Felix Auger-Aliassime is turning Paris into his late-season launchpad. After a gritty comeback win over Daniel Altmaier in the Round of 16 on Thursday, the Canadian returned on Saturday to subdue Alexander Bublik 7–6(3), 6–4 and book a place in Sunday’s Rolex Paris Masters final. The result vaults him into the eighth spot in the year-end Race—putting the ATP Finals back within his own control.

How Auger-Aliassime flipped the Altmaier test

Altmaier arrived brimming with confidence after a straight-sets takedown of top-eight seed Casper Ruud, and he carried that form into a fast 3–6 opening set against Auger-Aliassime. From there the Canadian adjusted: heavier first-serve locations, deeper return stances to buy time on Altmaier’s kick, and a higher percentage of first-ball forehands directed into the deuce corner. The payoff was immediate—6–3, 6–2 to close—built on a 20-minute stretch where FAA won repeated back-to-back return games and dialed down his forehand miss rate.

Key details from that match:

  • Serve recalibration: more body serves on big points to blunt Altmaier’s backhand chip.

  • Rally pattern tweak: earlier backhand line changes to avoid playing exclusively into the German’s cross-court comfort zone.

  • Court position: a step closer inside the baseline on neutral balls to finish with short forehands rather than trading from equal depth.

Semifinal statement: tiebreak poise, scoreboard pressure

Against Bublik on Saturday, Auger-Aliassime’s serve protected him through a no-breaks first set before he owned the breaker with a calm one-two punch—wide serve, forehand to the open court. Down 1–4 in the second set, he reeled off five straight games by squeezing Bublik’s second serve (commitment returns inside the baseline) and trusting his cross-court backhand to set up forehand finishes. The closing run featured double-digit aces, 30-plus winners, and a conspicuously low unforced-error count in long exchanges.

What decided it:

  • First-strike clarity: FAA won the battle of the +1 ball, especially serving deuce-court wide.

  • Return depth: repeated body-line returns on second serve forced shorter replies and mid-court looks.

  • Scoreboard composure: no panic at 1–4; he kept patterns intact and let Bublik’s risk curve bend.

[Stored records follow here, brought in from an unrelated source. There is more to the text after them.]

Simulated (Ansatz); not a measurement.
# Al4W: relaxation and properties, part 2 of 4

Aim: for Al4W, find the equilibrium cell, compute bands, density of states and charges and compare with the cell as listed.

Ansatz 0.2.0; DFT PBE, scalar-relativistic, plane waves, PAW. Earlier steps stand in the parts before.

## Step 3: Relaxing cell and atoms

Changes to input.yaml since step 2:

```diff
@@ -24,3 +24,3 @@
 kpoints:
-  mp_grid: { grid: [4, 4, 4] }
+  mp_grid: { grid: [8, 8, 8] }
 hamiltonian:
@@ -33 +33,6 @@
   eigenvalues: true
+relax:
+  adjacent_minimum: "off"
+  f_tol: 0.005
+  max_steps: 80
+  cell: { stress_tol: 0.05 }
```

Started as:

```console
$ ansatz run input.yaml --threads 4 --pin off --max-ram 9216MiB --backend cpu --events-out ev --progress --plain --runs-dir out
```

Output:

What it means for the Race to Turin

Auger-Aliassime’s week has flipped the math. By reaching the Paris final he leapfrogs into the final qualifying position and can clinch a spot outright by lifting the trophy on Sunday. Even without the title, he’s applied maximum pressure on his closest rival, who would then need a deep result next week to reclaim the ticket.

Live picture after the semis:

  • Qualified: the season’s top names are locked; seeding still in flux.

  • On the bubble: Auger-Aliassime sits eighth; his destiny now hinges primarily on one match—the Paris final.

Sunday’s final: Sinner or Zverev, two very different puzzles

Auger-Aliassime will face Jannik Sinner or Alexander Zverev.

  • If it’s Sinner: FAA must deny rhythm early. Expect aggressive second-serve returns into Sinner’s body and a premium on first-ball depth to avoid giving the Italian shoulder-high backhands. Finishing at net off inside-out forehands can shorten points before Sinner’s weight of shot accumulates.

  • If it’s Zverev: Protect the backhand corner on longer exchanges and target the ad-court slider on big points. FAA’s success often tracks with how many second-serve points Zverev is forced to play under pressure; step-in returns and occasional chip-charge looks can tilt that ledger.

Either way, indoor conditions at La Défense Arena reward clean contact and disciplined patterns—traits the Canadian has ridden all week.

Altmaier’s week deserves its own headline

Even in defeat, Daniel Altmaier leaves Paris with one of the week’s signature wins and a blueprint that travels: firm first-strike backhands, a biting kick serve to the ad court, and court-position bravery that took time away from higher-ranked opponents. His upset of Ruud and straight-sets efficiency in earlier rounds underline why he’s a dangerous draw when the indoor bounce sits high.

Numbers to watch in the final

  • FAA first-serve percentage: 65%+ is the threshold that has unlocked his forehand patterns all week.

  • Second-serve return points won: a leading indicator of whether he’s dictating or reacting.

  • Rally length distribution: if the share of 0–4-shot points rises, it favors Auger-Aliassime; 5–9-shot pockets even the field; 10+ tilts toward the more consistent baseliners.

The takeaway

Felix Auger-Aliassime arrived in Paris needing a surge; he’s produced one. Beating Altmaier from a set down and Bublik in straight sets has moved him to the brink of both a Masters 1000 title and a season-ending berth. One more disciplined performance on Sunday would turn a strong week into a defining one—and complete a savvy, pressure-proof run through the season’s final Masters.